By James Ramage

The dollar rose against the euro and edged higher against other currencies on Monday ahead of testimony Federal Reserve Chairwoman Janet Yellen will provide to Congress on the U.S. economy and interest rates.

The euro slid 0.4% to $ 1.1331 in late-afternoon trade. The Wall Street Journal Dollar Index, which weighs the dollar against a basket of highly traded currencies, rose 0.3% to 85.62, its highest level since Feb. 11.

Investors were hesitant to make large wagers before Ms. Yellen’s testimony, which begins Tuesday morning before the Senate Banking Committee. She meets with the House Financial Services Committee the following day.

Expectations vary widely for Ms. Yellen’s assessment of the U.S. economy and whether she will offer clues for the central bank’s schedule for raising interest rates for the first time since 2006. The Fed’s policy-making committee signaled in the statement of its January meeting that it could raise interest rates as early as mid-2015, citing solid gains in the labor market. Such a move would make the dollar more attractive to yield-hungry investors.

However, the minutes from the January meeting released last week took a surprisingly cautious tone and highlighted bigger risks to the U.S. economy stemming from a stronger dollar as well as slowing growth and falling prices abroad. The minutes’ tenor pushed back market expectations for a rate increase and drove the dollar lower.

“There was a lot of focus last week on the dovishness of the Fed minutes,” said Elsa Lignos, senior currency strategist at RBC Capital Markets. “But there’s plenty of room for Janet Yellen to take a more hawkish tone in her testimony.”
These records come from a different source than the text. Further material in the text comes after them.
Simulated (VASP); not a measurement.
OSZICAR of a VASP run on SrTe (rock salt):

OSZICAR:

In addition, investors will be watching U.S. inflation and growth data arriving later this week, said Camilla Sutton, chief currency strategist at Scotiabank. Specifically, investors will pay close attention to consumer-price index numbers for January scheduled for release on Thursday and, to a lesser extent, on the second estimate for fourth-quarter gross domestic product.

“We need a catalyst to break us out of these trading ranges,” Ms. Sutton said. “That’s likely to come from the Fed, or new U.S. data.”

In other trade, the dollar slipped 0.2% against the yen, to 118.83 yen.